Test Ergonomics

I’ve had this topic in the back of my mind for a while and recent talk by Russ Cox brought it back to the foreground. As with any of Russ’ writing it is well worth your while, I highly recommend you check it out. Of course he makes most of the points I wanted to make and then some, so my remarks will be mostly just a reaction to his talk.

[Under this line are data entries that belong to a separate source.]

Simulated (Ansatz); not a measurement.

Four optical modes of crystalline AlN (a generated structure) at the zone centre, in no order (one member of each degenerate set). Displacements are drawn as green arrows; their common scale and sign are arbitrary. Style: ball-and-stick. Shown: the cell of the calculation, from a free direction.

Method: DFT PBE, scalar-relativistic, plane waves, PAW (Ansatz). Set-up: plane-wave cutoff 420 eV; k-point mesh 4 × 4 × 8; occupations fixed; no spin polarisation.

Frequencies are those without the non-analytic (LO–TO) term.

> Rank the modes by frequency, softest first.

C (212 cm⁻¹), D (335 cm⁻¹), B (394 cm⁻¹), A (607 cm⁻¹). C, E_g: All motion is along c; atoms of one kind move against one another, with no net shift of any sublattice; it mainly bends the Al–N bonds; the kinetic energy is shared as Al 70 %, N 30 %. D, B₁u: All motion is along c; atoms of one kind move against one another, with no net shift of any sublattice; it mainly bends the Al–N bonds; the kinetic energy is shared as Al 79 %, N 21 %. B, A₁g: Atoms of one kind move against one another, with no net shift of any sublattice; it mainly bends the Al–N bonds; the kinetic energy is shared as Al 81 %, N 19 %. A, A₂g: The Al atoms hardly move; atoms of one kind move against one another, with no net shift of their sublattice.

What got me thinking about this topic is another example of what he calls “script-based tests”. I ran across it studying ledger-cli. The test directive is genius in its simplicity and pure ergonomics. A test is a simple text file consisting of

the sample ledger,
the tested command to execute against it and
the expected output.

The tested command and output is implemented as just another ledger item type (test), so you can use the same ledger parser to parse the test files as well. The ledger-cli test command simply executes the test items and compares the output reporting the success/fail results. Needles to say this was one of the first things I implemented in coin, here’s a short balance test for illustration:

commodity CAD
  format 1.00 CAD

account Assets:Bank
account Income:Salary
account Expenses:Food
account Expenses:Rent

2000/01/01 ACME
  Assets:Bank 1000 CAD
  Income:Salary

2000/01/02 Loeb
  Expenses:Food 20 CAD
  Assets:Bank

2000/01/03 
  Expenses:Rent 500 CAD
  Assets:Bank

test balance Expenses
    0.00 |   520.00 CAD | Expenses
   20.00 |    20.00 CAD | Expenses:Food
  500.00 |   500.00 CAD | Expenses:Rent
end test

test balance -b 2000/01/02
   0.00 | -520.00 CAD | Assets
-520.00 | -520.00 CAD | Assets:Bank
   0.00 |  520.00 CAD | Expenses
  20.00 |   20.00 CAD | Expenses:Food
 500.00 |  500.00 CAD | Expenses:Rent
end test

This may seem somewhat trivial in terms of the implementation aspects, but I think its power stems exactly from that simplicity and is amplified by the minimalism and ease of writing these tests. Any competent user of the tool can write a test, no need to be a programmer. You don’t need a development environment either, if you can run ledger-cli or coin, you can write and run tests. I find that brilliant.

I absolutely agree with Russ that ergonomics of the test suite is paramount. What I mean by ergonomics is

The tests are easy to read and write, brevity is a big part of this. If most of the test is long lines of boilerplate code, that’s not readable even if it spells things out very clearly. It wastes too much mental energy.
The tests (or at least some reasonably representative subset of the suite) are easy and quick to run while working on the code. You need quick feedback loop to make changes or write new code. It’s fine for the full suite to take a bit more time in the CI pipeline, but it’s not an unlimited time budget there either. You need to be able to be done with a pull request and move on in reasonable time. If you have to start multitasking because you have to wait a lot for things to happen, the results are going to be suboptimal.
The test suite is well designed and factored. If every tiny change to the code breaks dozens of test cases then there is too much redundancy in the test suite. Granted some changes will have sweeping fallout, but it cannot be the case with most changes.

I guess all this applies to ergonomics of code in general, so it just reinforces that the test code is as important as the rest of the project. It should be thorough yet minimal, it should be DRY and highly readable, it should be just as maintainable as the rest of the code. Sloppy and bloated test suite makes sloppy and bloated software.